Ledra Street has become the sixth crossing on the island to open since April 2003, when Turkish Cypriots for the first time lifted entry curbs for Greek Cypriots.
Tim Friend, reporting for Al Jazeera from Nicosia, said the opening of the Ledra Street crossing signalled “renewed optimism” for reunification in divided Cyprus.
“Its now felt the impetus is there on both sides of the border – from the Turkish Cypriot leaders and from the Greek Cypriot president as well,” he said.
Only a 70-metre stretch of Ledra Street is in the 300km UN buffer-zone, the Green Line, which partitions the island.
“Its an extraordinary moment,” Friend said.
“It’s not much in terms of distance but it means an awful lot in terms of history.”
The opening coincides with a three-day visit by Lynn Pascoe, head of the UN department of political affairs, to advance reunification efforts.
|Security was tight at the crossing, the
sixth to reopen since 2003 [AFP]
“There is a very positive tone here in Cyprus at the moment and a palpable sense of momentum,” Pascoe said on Wednesday.

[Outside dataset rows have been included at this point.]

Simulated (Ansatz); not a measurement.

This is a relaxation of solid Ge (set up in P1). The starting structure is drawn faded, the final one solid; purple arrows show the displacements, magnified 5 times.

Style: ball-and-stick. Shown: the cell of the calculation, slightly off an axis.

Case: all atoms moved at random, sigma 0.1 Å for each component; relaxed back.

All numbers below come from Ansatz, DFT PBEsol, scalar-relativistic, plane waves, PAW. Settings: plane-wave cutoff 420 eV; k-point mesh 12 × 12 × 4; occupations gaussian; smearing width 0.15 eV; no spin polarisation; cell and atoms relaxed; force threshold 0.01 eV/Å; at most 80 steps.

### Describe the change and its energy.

“I think Cypriots are right to have high expectations. I’m encouraged and I will pass this on to the [UN] secretary general [Ban Ki-moon] when I talk with him.”
Demetris Christofias, Cyprus’s newly elected president, and Mehmet Ali Talat, the Turkish Cypriot leader, agreed in March to open the crossing, reviving hopes of an overall peace deal.
As part of his visit, Pascoe has held talks with both the Greek and Turkish Cypriot leaders.
Hasan Ercakica, a spokesman for Talat, described the meeting as productive.
He said Pascoe had “seized the chance to acquire information regarding the way the Turkish Cypriot side considers the issue”.
Cyprus has been divided along ethnic lines since 1974, when Turkey seized its northern third in response to an Athens-engineered Greek Cypriot coup in Nicosia aimed at uniting the island with Greece.
A UN plan to reunite the island failed in 2004 when the Greek Cypriots voted against it in a referendum, although the Turkish Cypriots voted overwhelmingly in favour.
Ledra Street, known in Turkish as Lokmaci Street, is at the heart of Nicosia’s old commercial district.
It was a popular shopping thoroughfare in the past, and remains a popular promenade for families and tourists.